So I enjoy watching the Olympics, especially the summer games. I’ll watch pretty much anything that comes on, even if I don’t follow the sport at any other time. I’m just excited about watching the Games. With the exception of cycling and some college basketball, I don’t follow any sport, so that means I don’t know too much about the athletes and their events. So last night I was expecting McKayla Maroney to win the gold medal in the vault because the announcers were telling me that she was the best vaulter in the world, miles better than even the male champion, and the judges watch her vaults with their mouths open. So I gasped when she landed on her bottom and felt bad for her when she got the silver. And I laughed seeing her epic Bitch Face at the end and made the (I’m sure unoriginal) joke about her winning the gold medal in the Bitch Face event.

It’s not surprising that she’s getting all sorts of negative attention for her perceived bad attitude at winning the silver medal because we place great value on the idea of being a good sport, but I don’t think she’s that bad. It’s not unusual for silver medalists to be upset that they messed up just enough to lose the gold. Look at the Russian gymnasts who lost to Gabby Douglas in the all-around competition. She was probably monumentally upset at herself for falling on her butt. Plus, I think it might be just be her look. I noticed on the night they won the team gold that she gives great Bitch Face and there was nothing for her to feel bad about that night. And look at this picture. Her eyes are cutting me while her lips are trying to smile.
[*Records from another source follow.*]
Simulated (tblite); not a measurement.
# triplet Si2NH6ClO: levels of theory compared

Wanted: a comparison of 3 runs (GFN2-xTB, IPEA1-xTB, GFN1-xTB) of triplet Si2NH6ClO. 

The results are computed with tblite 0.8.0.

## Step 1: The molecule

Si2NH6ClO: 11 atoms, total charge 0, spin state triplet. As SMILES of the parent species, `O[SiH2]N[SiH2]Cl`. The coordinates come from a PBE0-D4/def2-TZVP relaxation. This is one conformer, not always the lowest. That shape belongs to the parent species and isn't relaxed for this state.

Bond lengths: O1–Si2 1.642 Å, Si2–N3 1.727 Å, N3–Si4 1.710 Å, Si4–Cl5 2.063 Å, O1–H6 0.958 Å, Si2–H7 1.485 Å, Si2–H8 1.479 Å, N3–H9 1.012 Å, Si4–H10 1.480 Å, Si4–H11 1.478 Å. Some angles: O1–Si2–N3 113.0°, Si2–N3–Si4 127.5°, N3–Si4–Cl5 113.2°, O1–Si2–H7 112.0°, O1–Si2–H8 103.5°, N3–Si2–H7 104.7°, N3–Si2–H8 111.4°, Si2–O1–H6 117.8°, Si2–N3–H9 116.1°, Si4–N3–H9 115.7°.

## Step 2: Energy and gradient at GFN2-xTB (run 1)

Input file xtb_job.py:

I guess I give her the benefit of the doubt because I have Unintentional Bitch Face much of the time. It runs in my family. I just have a mean look to my face, even when I’m not thinking any mean or bitchy thoughts. I could be thinking about cute puppies or babies and still be scowling. My face got me a reputation at school and among my students. Lots of people think I’m a bitch because of it. (Okay, I admit to a having a temper, too, but plenty of people have never seen me angry and still think I’m mean.)

And having fibromyalgia means a whole lot of Unintentional Bitch Face. Lots of clenching my jaw and grimacing trough the pain. Lots of sighing big sighs. Lots of nonverbal signals that tell people I don’t like them when really I’m just trying to make it through the day with some heavy duty pain. I have to tell people “Sorry, it’s not you. It’s the pain in my back, my knees, my shoulders, all over my body.”

So I give the girl a break. Maybe she is a poor sport, but maybe it’s just her look. And maybe that face had more to do with how she was feeling about herself than how she was feeling about anyone else.